New York police clear building occupied by pro-Palestinian protesters at Columbia
Officers have swept through other campuses across the US over the last two weeks, leading to confrontations and more than 1,100 arrests in at least 20 states
Streets closed off to traffic in a wide perimeter around Columbia University and the deployment of hundreds of special operations police officers on Tuesday were signs that a forceful eviction of pro-Palestinian protesters was imminent. After a day of tense calm punctuated by student concentrations in support of the protesters who had locked themselves up inside Hamilton Hall, an administrative campus building, hundreds of NYPD officers were deployed outside the main entrance to the campus of the elite university at 7 p.m., ready to intervene.
At around 9:15 p.m., the police entered the premises. Between 30 and 40 officers climbed up a ladder and entered the occupied building through an upper floor window. Hamilton Hall, which has a history of student occupations, was cleared before dawn on Wednesday and dozens of students were arrested without putting up any resistance.
Elsewhere, arrests were also made at the nearby City College of New York, where demonstrators were in a standoff with police outside the public college’s main gate. And across the country, clashes broke out overnight between dueling groups at the protest encampment at the University of California, Los Angeles. Police have swept through other campuses across the U.S. over the last two weeks, leading to confrontations and more than 1,100 arrests in at least 20 states.
While the specialized officers approached Columbia’s Morningside campus on foot from adjacent streets, the university’s Emergency Management Operations team urged students to shelter in place due to increased activity on the Morningside campus. Failure to comply could result in disciplinary action, they warned. The NYPD issued the same notice to students living in one of the seven residence halls on campus.

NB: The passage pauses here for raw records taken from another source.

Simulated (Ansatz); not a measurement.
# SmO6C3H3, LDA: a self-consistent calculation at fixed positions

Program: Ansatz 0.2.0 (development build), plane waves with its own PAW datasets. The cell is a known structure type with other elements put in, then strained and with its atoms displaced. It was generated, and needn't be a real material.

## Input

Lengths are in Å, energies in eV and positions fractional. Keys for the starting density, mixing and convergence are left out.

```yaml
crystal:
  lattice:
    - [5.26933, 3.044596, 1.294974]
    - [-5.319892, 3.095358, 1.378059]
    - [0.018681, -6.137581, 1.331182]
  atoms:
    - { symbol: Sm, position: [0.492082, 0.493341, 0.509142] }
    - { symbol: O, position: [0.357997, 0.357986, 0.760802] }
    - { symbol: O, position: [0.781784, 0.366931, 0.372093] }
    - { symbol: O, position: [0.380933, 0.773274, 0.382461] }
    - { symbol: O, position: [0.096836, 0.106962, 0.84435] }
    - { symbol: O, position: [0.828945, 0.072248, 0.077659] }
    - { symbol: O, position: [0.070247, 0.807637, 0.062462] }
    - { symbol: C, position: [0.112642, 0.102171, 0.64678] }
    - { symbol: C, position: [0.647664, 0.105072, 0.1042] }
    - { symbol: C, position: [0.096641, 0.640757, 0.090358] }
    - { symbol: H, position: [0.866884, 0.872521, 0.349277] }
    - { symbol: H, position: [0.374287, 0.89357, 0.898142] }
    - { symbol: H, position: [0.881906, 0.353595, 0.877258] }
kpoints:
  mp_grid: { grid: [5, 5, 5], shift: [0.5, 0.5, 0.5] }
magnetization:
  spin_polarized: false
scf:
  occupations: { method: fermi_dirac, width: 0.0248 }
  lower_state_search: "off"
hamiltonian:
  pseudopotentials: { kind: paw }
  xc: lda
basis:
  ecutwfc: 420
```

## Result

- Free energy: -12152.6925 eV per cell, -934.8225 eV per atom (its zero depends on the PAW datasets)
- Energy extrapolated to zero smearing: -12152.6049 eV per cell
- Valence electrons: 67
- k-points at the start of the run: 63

The occupation of Hamilton Hall by a so-called “autonomous group” made up of dozens of protesters early on Tuesday seems to have changed the mind of the Columbia governing board, which until now had ruled out resorting to the police again to restore order on the premises. The police must be specifically asked to intervene and cannot do so on their own decision. Two weeks ago the NYPD was called in to dismantle the first Gaza solidarity encampment, which ended in around 100 arrests.
Columbia published the letter sent by President Nemat Minouche Shafik to the NYPD on April 30 to request help. “The events on campus last night have left us no choice. With the support of the University’s Trustees, I have determined that the building occupation, the encampments, and related disruptions pose a clear and present danger to persons, property, and the substantial functioning of the University and require the use of emergency authority to protect persons and property,” wrote the president. “With the utmost regret, we request the NYPD’s help to clear all individuals from Hamilton Hall and all campus encampments.”
The students barricaded in Hamilton Hall had renamed the building Hind’s Hall in memory of Hind Rajab, a Palestinian five-year-old girl who died alone, among corpses, begging for help for hours after the vehicle in which she was traveling was hit by Israeli fire. In an update sent by the university, officials warned that “students occupying the building face expulsion.” They also said that “this is about responding to the actions of the protesters, not their cause.”
The nationwide protests, which were initiated at Columbia and quickly spread to other universities from coast to coast, is reminiscent of the outcry against the Vietnam War and, as those protests did in 1968, it is now affecting the political sphere. Pressure has come not only from Republican members of Congress — the Speaker of the House, Mike Johnson, visited the campus last week in support of Jewish students — but also from some Democrats ahead of the presidential election in November, with the protests threatening to cost President Joe Biden even more support at the polls.